Overview

PKS 1.1.5 was recently released and has a number of important bug fixes and improvements. These include:

Support for NSX-T 2.2
NCP 2.2.1
TLS support for Kubernetes Ingress
NCP is no longer a Kubernetes Pod and is now a Linux process running on the master nodes
NCP no longer creates duplicate virtual servers when restarted, which would happen when a master VM was restarted. This was problematic since the LB could only support 10 virtual servers. Once this limit was reached you would no longer be able to created Kubenetes load balanced servers or ingresses.
All virtual servers are now removed when deleting multi-port Kubernetes services. Previously virtual servers would be left behind, which again would cause the LB to hit the maximum of 10 virtual servers.
Running the pks delete-cluster command will now cleanup NSX-T related resources even if the cluster is in a bad state. Previously this required running the PKS NSX-T cleanup script.

See the release notes for more information.

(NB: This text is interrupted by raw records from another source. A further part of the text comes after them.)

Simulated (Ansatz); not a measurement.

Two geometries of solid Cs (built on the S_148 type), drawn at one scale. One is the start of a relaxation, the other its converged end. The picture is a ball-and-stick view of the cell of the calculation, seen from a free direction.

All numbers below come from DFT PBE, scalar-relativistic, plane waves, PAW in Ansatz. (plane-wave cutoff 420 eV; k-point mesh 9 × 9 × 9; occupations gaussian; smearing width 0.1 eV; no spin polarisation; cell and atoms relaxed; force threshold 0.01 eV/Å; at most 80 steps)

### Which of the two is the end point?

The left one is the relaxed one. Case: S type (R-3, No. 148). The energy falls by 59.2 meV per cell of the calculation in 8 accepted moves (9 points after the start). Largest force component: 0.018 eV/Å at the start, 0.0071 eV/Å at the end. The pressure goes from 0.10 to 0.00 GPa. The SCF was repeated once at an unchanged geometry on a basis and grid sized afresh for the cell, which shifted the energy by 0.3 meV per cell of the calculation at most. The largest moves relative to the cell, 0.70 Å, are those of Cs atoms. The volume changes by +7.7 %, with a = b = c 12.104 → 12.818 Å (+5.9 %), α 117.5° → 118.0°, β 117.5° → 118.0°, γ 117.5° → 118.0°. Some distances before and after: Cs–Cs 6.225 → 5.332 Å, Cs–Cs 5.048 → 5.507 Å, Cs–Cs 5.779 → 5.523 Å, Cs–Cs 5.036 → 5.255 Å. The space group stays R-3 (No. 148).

Recovering from some of these issues required running multiple API calls and was kind of a pain. I’ve been putting the 1.1.5 release through its paces in multiple lab environments and it’s resolved all of the issues that I was running into.

This walk through will show how to upgrade from PKS 1.1.x to 1.1.5.

Upgrade Checklist

Read the Release Notes
Read the Documentation
Verify the health of the current environment:
- Run kubectl get nodes for all Kubernetes context and verify that all all nodes are in a ready state.
- Run kubectl get pods –all-namespaces for all Kubernetes context and verify that all pods are running.
- Run bosh -d service-instance <UUID> instances –ps for each BOSH Kubernetes deployment and verify that all the processes are in a running state.
- Make sure there are no issues at the IaaS layer. If using vSphere, verify that datastores have enough space, hosts have enough memory, there are no alarms, hosts are in a good state, etc.
Backup the environment

Files Used

Upgrade the PKS Tile

In the Ops Manager portal, select Import a Product, browser to the PKS file and select it. When using Chrome, you can monitor the upload progress in the status bar:

It can take a while once it gets to Waiting for 10.40.14.3…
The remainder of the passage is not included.